The Constitutional Principle: Presumption of Innocence
At the core of modern democratic jurisprudence lies the Presumption of Innocence, explicitly guaranteed under Article 27, Paragraph 4 of the South Korean Constitution. This principle dictates that a suspect must be treated as innocent until proven guilty in a court of law, serving as a vital shield to protect human dignity during investigative processes.
Historian Lee points out that detaining a 95-year-old individual who poses no realistic flight risk appears unnecessarily severe. This is especially poignant given Chairman Lee's background as a veteran who fought in the Korean War—leading observers to question whether the state is failing to provide the basic dignity and respect due to those who served the nation.
A 2,000-Year Tradition of Protecting the Elderly
Interestingly, the argument against detaining the ultra-elderly is deeply rooted in East Asian legal history. In his special commentary, the historian highlighted that ancient legal codes consistently restricted the physical detention of advanced-age individuals.
The Tang Code (唐律): Over a thousand years ago, Article 484 of the Tang Code—which formed the bedrock of East Asian jurisprudence—strictly regulated the treatment of suspects aged 70 or 80 and above, stating that they should not be carelessly imprisoned.
The Joseon Dynasty Accord: This humanitarian principle was fully adopted by the Ming Dynasty and subsequently integrated into the legal system of the Joseon Dynasty. Under the reign of King Sejong the Great, judicial officials were constantly reminded to exercise extreme caution and restraint, forbidding pretrial detention for the elderly unless the crime involved high treason.

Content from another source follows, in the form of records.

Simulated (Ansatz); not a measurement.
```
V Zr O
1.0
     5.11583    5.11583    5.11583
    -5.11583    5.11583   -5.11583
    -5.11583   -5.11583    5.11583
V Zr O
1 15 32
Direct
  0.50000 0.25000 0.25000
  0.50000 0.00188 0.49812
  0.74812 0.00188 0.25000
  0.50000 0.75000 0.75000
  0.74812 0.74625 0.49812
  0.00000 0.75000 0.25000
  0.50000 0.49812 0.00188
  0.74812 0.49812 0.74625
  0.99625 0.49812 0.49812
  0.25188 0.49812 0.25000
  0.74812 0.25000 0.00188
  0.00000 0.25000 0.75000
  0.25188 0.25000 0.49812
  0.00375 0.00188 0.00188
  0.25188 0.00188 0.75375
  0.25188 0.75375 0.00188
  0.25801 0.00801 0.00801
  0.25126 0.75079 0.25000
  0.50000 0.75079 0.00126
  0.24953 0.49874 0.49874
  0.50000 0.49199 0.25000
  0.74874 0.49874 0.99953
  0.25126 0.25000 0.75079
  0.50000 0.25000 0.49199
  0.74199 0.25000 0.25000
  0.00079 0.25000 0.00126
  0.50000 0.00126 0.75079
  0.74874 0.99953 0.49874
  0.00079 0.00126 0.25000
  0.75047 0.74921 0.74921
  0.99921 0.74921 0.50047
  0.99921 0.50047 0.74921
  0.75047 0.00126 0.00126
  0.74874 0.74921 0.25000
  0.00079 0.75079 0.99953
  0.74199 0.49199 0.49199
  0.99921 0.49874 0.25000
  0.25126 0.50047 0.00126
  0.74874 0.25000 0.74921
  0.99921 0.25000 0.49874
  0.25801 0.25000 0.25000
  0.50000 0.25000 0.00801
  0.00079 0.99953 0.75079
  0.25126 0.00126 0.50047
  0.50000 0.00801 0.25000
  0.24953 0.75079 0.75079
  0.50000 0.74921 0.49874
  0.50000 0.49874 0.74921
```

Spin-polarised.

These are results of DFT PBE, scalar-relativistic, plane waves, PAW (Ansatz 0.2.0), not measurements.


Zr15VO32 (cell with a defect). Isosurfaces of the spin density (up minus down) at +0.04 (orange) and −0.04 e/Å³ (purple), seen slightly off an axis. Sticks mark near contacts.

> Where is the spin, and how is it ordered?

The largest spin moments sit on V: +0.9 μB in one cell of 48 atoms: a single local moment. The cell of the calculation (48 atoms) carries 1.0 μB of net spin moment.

Substantive Justice Over Mechanical Punishment
The historical consensus is clear: true justice has never been about the mechanical enforcement of rules without regard for human vulnerability. When a legal system ignores age and physical fragility, it risks transforming from an instrument of justice into a cold, mechanical apparatus.
The Path Forward
True democratic governance is restored when the judiciary aligns itself with both modern constitutional human rights protections and long-standing historical traditions of judicial restraint. Ultimately, as the classic Eastern proverb suggests, Sapi-gwi-jeong (事必歸正)—all things will inevitably return to the right path.